For three years Rey Colon had been one of the YMCA’s rising executive stars. He was widely praised for, among other things, overseeing the construction of the Y’s new branch in Logan Square. Then on August 16 the Y abruptly fired him.

Why? The Y won’t say, but Colon claims the Y allowed itself to be bullied by 35th Ward alderman Vilma Colom, whom Colon plans to challenge in next year’s election. “Vilma called them up and complained about me running, and they caved,” he says. “It’s not the Y’s finest moment. It’s dirty politics–a lesson for anyone who challenges the machine.”

The political fight had started with the aldermanic redistricting of the early 1990s, when the 35th Ward was carved out of portions of Humboldt Park, Logan Square, and other near-northwest neighborhoods. Without an incumbent, the 35th was considered prime political territory by rival factions–one led by Congressman Luis Gutierrez, the other by 33rd Ward alderman Richard Mell.

In the 1995 aldermanic election Gutierrez backed a police officer named Louis Lara. Mell backed Colom, an Allstate insurance agent who’d touched both ends of the political continuum–she was a far-left radical in college in the 70s and a far-right politician when she ran for city clerk as a conservative Republican in the early 90s–before finding her place somewhere in the middle. “I’m hard to pin down because I’m not a politician,” she says. “I’m a public servant. I’m all about service. I grew up here. I went to Moos school and Yates school and Schurz High School. This is my community.”
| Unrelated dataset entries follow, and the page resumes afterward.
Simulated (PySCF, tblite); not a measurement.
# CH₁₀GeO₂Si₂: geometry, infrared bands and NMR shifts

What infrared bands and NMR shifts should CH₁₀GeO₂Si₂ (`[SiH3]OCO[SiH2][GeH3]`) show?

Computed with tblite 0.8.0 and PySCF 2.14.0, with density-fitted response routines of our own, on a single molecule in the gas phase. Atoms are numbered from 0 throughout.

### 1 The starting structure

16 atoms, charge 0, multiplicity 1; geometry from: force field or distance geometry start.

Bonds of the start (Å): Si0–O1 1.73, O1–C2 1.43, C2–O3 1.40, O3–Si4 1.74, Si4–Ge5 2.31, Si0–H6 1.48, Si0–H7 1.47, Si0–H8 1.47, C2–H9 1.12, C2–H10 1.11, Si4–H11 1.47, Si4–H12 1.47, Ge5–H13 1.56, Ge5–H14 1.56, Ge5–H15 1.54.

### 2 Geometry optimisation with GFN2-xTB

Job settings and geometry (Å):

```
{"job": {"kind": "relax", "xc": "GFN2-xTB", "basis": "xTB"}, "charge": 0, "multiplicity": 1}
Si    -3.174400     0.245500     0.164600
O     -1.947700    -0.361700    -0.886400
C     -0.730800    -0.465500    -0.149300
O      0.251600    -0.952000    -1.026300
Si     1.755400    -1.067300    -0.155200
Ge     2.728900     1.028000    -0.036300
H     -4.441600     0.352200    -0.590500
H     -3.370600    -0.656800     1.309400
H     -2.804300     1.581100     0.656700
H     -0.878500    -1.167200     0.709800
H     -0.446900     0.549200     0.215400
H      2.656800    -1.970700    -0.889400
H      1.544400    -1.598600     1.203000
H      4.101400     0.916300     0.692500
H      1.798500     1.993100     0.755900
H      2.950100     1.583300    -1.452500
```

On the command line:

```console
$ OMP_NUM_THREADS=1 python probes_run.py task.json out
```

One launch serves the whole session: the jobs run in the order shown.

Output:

By almost all accounts, the aldermanic campaign of 1995 was mean and nasty, even by Chicago standards. And like all great ward fights, it continued after the election was over. In her first few months in office Colom made it clear that she relished a good fight, frequently telling rooms filled with voters exactly what they didn’t want to hear. When, for instance, a group of local residents asked her to support their proposal to convert the Unity play lot, at Drummond and Kimball, into a basketball court, she said no. When the residents pointed out that they’d been working on the plan with the Park District for over a year and had the support of almost all the local social service agencies, she still said no, claiming to represent a “silent majority” of opposition. “I know these people [who support the basketball courts],” Colom said at the time. “They’re the ones who didn’t support me in the last election. They just want to use this [basketball] court to keep that fight going.”

Her supporters loved her for being defiant–one likened her to “the Lone Ranger standing up to the mobs.” But it only made her opponents more determined to unseat her, and as the 1999 election approached they rallied around Colon. Like Colom, he’s Puerto Rican and he grew up in Logan Square. “I went to Darwin grade school and Schurz High School,” he says. “I was not a great student. I was probably destined to drift, but what happened is that my older brother, Ricardo, got killed in a drive-by shooting when he was only 19. That was in 1979. It woke me up. I was 18 when it happened. I got it together after that.”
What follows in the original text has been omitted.